Great User Experience (UX) can lead to better conversion rates and return customers. On the flip side, bad UX can ruin conversion rates and ultimately your business. Providing a user-centric experience isn’t just about making a pretty website, although that’s definitely part of it, there is so much more to it! Through our experience conducting in-depth UX/UI audits on eCommerce websites across numerous industries, we’ve identified common UX mistakes we continually see website after website.
First things first – who are you targeting? This is a question a lot of clients seem to not be able to answer. Even if you don’t know all of the details or have full personas mapped out, it’s helpful to have some idea to help inform decisions. For example, if you’re targeting men, you’re likely not going to have pinks and florals. If you’re targeting people over 60, you’ll likely want to make sure the font size is large enough for them to read easily.
Make it easy for your customers to navigate your online store and easily find what they are looking for. Did you know your website header (including navigation) is generally the first impression a customer experiences with your brand and it often sets the tone for their experience? Over the past 15 years, a consistent issue we see across eCommerce websites we’ve audited is having a chaotic category structure, using industry jargon, or having links leading to empty pages – all of these are a sure way to break user trust.
According to Oberlo, 72.89% of users are shopping on their mobile devices over their desktops. By neglecting your mobile experience, you’re likely leaving a lot of revenue on the table for a competitor to take. In your Google Analytics dashboard, have you noticed users starting on mobile, but checking out on desktop? That should be an immediate red flag.
Design, Features, and Content
It’s important to have a balance between the site design, features, and content in order to provide a great experience for your users.
If you have an online store that has a lot of wonderful features but they aren’t easy to use, don’t function correctly, or aren’t aesthetically pleasing, the features (no matter how great) won’t have a good impact. And, if you have too many features it likely will be confusing for the user.

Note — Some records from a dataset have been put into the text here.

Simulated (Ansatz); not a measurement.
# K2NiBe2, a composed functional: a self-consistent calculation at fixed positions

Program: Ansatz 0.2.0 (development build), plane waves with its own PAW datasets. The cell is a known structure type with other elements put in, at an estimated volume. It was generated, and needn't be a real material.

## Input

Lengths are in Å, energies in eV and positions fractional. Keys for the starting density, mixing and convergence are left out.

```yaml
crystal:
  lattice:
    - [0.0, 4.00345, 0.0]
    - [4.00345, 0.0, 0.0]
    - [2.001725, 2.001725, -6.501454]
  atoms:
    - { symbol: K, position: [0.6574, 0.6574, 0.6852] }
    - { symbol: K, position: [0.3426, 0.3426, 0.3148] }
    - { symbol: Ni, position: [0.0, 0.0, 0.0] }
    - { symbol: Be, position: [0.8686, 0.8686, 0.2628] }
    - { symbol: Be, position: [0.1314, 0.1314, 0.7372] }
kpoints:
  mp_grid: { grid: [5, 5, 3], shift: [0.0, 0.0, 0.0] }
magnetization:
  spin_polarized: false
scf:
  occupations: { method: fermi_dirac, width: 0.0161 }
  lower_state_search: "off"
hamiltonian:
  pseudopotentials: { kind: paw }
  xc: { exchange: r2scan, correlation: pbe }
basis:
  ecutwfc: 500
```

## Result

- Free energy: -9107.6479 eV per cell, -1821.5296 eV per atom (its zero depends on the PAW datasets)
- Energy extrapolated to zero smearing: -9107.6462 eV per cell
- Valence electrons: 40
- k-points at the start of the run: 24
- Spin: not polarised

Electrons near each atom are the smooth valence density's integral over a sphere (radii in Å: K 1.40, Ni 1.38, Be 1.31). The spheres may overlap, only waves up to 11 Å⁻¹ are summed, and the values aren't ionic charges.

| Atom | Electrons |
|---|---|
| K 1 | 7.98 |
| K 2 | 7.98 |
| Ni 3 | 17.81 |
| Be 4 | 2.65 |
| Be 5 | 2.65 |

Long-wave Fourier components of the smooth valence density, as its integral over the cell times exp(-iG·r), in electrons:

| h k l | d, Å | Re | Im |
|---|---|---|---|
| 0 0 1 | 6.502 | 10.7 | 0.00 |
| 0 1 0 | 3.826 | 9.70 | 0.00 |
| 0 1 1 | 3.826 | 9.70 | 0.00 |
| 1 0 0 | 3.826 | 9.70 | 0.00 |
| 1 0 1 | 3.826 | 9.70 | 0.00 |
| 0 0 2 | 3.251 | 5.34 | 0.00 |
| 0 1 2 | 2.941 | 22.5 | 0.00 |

White space or negative space is described as the area between design elements and content (and no it doesn’t necessarily have to be white). Many people seem to think of it as “wasted space” but research shows that leaving this space puts emphasis on important elements, helps users process information, and promotes legibility which ultimately leads to a better experience.
Content is a huge part of the design, therefore, they should work together not against each other. When you have large blocks of content it can become overwhelming and users are less likely to read all that valuable information you spent all that time crafting. Instead, focus on bite-sized pieces of content that are easily scannable and digestible.